Something is off with the link’s measurements. 3.7V is a li-ion cell’s nominal voltage, not its lower limit. Typical operating range is 3.0V - 4.2V. No battery chemistry I’m familiar with would have a lower cutoff as high as 3.7V.
Comment on Is Fast Charging Killing the Battery? A 2-Year Test on 40 Phones
frongt@lemmy.zip 3 weeks agoBest source I can find: …medium.com/how-i-realized-android-battery-percen…
3.7v is 0%, 4.2v is 100%. But a lithium battery can go higher and lower, it’s just that doing that can harm the battery, perhaps spectacularly. OEMs just narrow the voltage range to extend life. When you set a charge limit, it narrows that range further.

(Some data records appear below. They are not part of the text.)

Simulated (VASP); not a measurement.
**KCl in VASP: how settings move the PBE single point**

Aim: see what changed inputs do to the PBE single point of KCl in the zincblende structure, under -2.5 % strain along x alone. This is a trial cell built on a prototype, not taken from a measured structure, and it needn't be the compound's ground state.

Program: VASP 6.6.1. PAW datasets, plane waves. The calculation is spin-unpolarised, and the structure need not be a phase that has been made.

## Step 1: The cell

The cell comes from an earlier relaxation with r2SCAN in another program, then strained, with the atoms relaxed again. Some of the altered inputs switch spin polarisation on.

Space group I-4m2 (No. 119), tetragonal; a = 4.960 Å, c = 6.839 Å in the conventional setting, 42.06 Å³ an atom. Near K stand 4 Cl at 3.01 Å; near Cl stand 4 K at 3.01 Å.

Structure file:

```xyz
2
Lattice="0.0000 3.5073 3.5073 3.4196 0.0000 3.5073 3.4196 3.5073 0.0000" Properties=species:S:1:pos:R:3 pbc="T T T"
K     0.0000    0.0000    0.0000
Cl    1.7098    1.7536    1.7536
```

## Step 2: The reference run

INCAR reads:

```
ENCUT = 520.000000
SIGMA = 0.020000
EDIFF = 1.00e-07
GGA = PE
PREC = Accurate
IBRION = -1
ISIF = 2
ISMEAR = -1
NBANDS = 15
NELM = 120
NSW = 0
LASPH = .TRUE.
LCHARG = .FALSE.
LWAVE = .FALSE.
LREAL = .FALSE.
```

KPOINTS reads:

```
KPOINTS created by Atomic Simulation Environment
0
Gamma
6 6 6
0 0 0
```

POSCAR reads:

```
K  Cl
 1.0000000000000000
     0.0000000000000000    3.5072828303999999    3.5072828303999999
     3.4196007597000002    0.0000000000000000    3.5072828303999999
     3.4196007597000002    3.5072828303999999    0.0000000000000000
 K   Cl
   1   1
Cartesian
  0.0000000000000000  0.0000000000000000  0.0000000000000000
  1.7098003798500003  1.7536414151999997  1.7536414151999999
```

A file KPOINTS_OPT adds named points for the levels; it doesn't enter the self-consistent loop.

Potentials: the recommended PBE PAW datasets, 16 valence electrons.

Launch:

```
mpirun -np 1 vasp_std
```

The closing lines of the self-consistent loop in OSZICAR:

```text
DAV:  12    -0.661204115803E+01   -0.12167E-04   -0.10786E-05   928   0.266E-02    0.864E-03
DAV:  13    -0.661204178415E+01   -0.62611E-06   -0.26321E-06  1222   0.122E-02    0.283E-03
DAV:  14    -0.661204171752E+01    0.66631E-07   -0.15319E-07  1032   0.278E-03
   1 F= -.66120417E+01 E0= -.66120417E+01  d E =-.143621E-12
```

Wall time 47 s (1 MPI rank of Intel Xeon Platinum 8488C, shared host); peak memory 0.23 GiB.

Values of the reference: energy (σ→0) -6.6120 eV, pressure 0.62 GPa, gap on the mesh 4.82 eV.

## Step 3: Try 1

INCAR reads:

stealth_cookies@lemmy.ca 3 weeks ago
xep@discuss.online 3 weeks ago
You’ll find that based on 3.7 - 4.2 that most li-ion batteries are indeed charged from 0-100 and not 20-80 as you previously claimed. Manufacturers have no reason to overprovision consumer products that are made to be replaced in 5 years or so.
frongt@lemmy.zip 3 weeks ago
Yes, that’s what I said. You could go higher and lower, and it would be reasonable to do for a short-life device, but they reduce it to extend the life.